FIG. 8A is a flow chart illustrating a process for determining an appropriate reason to display for rejecting an applicant and displaying that reason. The process starts at 800. In a step 802, the main factors given by the credit bureau that affect the FICO score are obtained. Generally, the main factors identified by the credit bureau for the FICO score are provided in the form of a numerical code that corresponds to a predetermined factor. In a step 804, the credit bureau code is mapped to an internal code that is determined from a data structure that maps bureau codes to internal factors. In one embodiment, the data structure is a table such as that illustrated in FIG. 8B.
 Certain credit bureau codes that indicate positive factors that would be inappropriate bases for rejection such as home ownership are mapped by the data structure to a general rejection reason such as “Applicant rejected based on FICO score” or “Applicant rejected based on credit bureau data.” Although such general reasons may be provided to the applicant as a last resort, it is preferred that a more specific reason be given. To that end, a step 806 checks whether any of the FICO reasons have been mapped to any specific rejection reasons. If all of the FICO reasons map only to the general reason, then control is transferred to a step 808.

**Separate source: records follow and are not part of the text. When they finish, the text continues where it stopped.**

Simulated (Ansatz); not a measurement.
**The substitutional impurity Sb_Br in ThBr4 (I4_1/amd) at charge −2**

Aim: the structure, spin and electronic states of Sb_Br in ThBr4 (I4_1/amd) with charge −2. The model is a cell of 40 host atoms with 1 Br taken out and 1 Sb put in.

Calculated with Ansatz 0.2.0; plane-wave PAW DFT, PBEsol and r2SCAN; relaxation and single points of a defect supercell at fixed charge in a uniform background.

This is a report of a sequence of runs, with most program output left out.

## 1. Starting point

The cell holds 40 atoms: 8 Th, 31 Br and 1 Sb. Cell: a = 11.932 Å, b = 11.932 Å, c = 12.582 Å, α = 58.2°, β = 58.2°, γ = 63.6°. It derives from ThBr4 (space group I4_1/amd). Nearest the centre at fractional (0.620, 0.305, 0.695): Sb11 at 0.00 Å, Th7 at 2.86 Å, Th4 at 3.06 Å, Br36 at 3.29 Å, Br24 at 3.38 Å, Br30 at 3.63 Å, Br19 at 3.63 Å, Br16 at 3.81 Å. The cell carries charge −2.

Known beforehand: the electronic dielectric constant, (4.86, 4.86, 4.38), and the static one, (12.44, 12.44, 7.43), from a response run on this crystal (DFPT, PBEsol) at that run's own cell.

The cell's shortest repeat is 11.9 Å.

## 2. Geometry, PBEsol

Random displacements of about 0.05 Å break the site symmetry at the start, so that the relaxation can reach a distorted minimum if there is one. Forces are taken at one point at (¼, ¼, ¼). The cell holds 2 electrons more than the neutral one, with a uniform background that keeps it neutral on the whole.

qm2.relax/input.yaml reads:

 In step 808, the rejection process begins to attempt to find a more appropriate reason for rejection of the applicant. First, the results of the various attribute tests generated by the Underwriter are obtained. In a step 810, it is checked whether any of the attribute test results map to an appropriate rejection reason. If an attribute test result maps to an appropriate reason, then control is transferred to a step 812 and the attribute reason is assigned as the reason given to the applicant upon rejection. If the attribute test does not map to an appropriate reason, then control is transferred to a step 816 and a general reason is assigned as the reason given to the applicant upon rejection. If, in step 806, it was determined that one or more of the FICO score factors identified by the credit bureau correspond to an acceptable rejection reason other than the general rejection reason, then that reason is assigned as the reason to be given to the applicant in a step 814. Whether or not a specific reason is identified by that above mentioned steps, control is transferred to a step 818 where the reason is displayed to the applicant and the process then ends at 820.
FIG. 8B is a diagram illustrating one data structure used to map main FICO factors provided by the credit bureau (referred to as external codes) to internal decline codes as well as reasons for rejection to be provided to rejected applicants. It should be noted that although a table is shown, other data structures such as a linked list are used in other embodiments. Each external code maps to an internal code that corresponds to an internal reason for rejecting the applicant. The actual reason is also stored for each internal code. As described above, certain external codes correspond to internal codes that provide only a general rejection reason. Other external codes are mapped to internal codes that allow a specific rejection reason to be given.
 Once an appropriate rejection reason is selected, it is necessary to display the reason to the applicant. In one embodiment, the reason is displayed on a web page along with an acknowledgement button that allows the applicant to acknowledge that he or she has read the rejection message. FIG. 9 is a flow chart illustrating how a rejection reason may be obtained. The process starts at 900. In a step 902, the reason for rejection is retrieved. Next, in a step 904, the rejection reason is displayed. In addition, in a step 906, a link to a credit counseling site is also displayed. The acknowledgement button is displayed in a step 908. When the applicant leaves the rejection page, a step 910 checks whether the acknowledgement button has been activated. If the button has been activated, then control is transferred to a step 912 where the application is marked as having had an acknowledgement to a rejection. If the acknowledgement button has not been activated, then control is transferred to a step 914 and the application is marked as not having had an acknowledgement to a rejection. The process ends at 916.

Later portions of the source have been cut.